Whether they’re talking about a new government policy or defending their right to put pineapple on pizza, people are biased about every subject on the planet.
The problem is that these judgments are being passed through to machine learning models in the data that’s used to train the models, in the algorithms used to generate the models and in the way the models are deployed in practice.
What does this mean for a global society that’s increasingly dependent on robotic assistants? It means that oversight is needed to make sure the outputs of an AI system are fair and unbiased.
What Biases Exist Within AI?
Literature often discriminates between data, algorithmic, social and societal bias in AI. While data and algorithmic biases can be due to biased data sampling or preparation, social and societal biases could be due to less representation of a minority group among IT teams.
In machine learning, data/algorithmic bias is the result of a systematic error or deviation from the truth in a model’s predictions. When unconscious and conscious biases find their way into the data sets used to train the model, they will also sneak their way into AI outputs.
She decided to study how AI from vendors like Amazon, Google, Microsoft and IBM treat different skin types and genders and found that the systems worked significantly better for lighter skinned faces (both male and female) and made the most mistakes for dark-skinned women. The problem? The training data was not diverse enough. No surprise there — the companies were using images of their disproportionately white, male tech workforce to train their AI systems.

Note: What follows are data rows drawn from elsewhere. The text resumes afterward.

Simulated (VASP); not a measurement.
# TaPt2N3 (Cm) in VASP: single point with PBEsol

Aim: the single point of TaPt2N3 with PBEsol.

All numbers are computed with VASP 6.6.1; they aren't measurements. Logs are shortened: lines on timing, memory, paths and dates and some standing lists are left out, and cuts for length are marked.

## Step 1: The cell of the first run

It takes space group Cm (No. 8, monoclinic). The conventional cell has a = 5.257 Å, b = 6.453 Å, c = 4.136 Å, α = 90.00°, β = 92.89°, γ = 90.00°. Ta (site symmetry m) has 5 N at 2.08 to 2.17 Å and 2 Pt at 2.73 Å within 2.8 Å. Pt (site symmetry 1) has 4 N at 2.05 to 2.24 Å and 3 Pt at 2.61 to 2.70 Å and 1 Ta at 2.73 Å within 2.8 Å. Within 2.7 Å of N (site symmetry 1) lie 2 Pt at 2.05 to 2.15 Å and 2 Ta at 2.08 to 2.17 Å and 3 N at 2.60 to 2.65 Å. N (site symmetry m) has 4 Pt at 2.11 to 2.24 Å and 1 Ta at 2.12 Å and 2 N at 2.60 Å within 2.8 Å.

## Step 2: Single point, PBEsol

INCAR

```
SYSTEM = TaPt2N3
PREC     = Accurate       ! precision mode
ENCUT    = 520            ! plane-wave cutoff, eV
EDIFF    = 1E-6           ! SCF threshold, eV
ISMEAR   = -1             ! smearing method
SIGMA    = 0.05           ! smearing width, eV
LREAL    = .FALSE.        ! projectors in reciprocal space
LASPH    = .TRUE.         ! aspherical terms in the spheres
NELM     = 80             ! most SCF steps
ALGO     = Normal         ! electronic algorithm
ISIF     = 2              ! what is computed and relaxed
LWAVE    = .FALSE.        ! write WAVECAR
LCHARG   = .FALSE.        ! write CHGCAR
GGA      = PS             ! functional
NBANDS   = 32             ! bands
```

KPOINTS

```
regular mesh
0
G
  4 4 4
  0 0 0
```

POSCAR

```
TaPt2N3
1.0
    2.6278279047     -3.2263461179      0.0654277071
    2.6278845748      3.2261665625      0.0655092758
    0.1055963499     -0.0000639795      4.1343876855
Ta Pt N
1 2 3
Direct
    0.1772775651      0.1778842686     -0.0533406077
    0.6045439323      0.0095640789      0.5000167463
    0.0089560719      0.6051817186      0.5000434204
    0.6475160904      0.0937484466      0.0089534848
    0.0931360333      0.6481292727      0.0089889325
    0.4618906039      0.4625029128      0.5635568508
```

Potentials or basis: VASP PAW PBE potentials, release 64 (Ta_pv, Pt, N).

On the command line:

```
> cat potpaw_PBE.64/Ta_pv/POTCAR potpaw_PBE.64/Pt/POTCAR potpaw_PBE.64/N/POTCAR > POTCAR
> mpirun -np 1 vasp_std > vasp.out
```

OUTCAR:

And that brings us to gender bias. In 2019, Genevieve Smith found that out when she and her husband applied for the same credit card. Despite having a slightly better credit score and the same income, expenses and debt as her husband, the credit card company set her credit limit at almost half the amount of her husband’s. No surprise there either — the AI systems were trained with historical data and historically, women have lower credit limits than men.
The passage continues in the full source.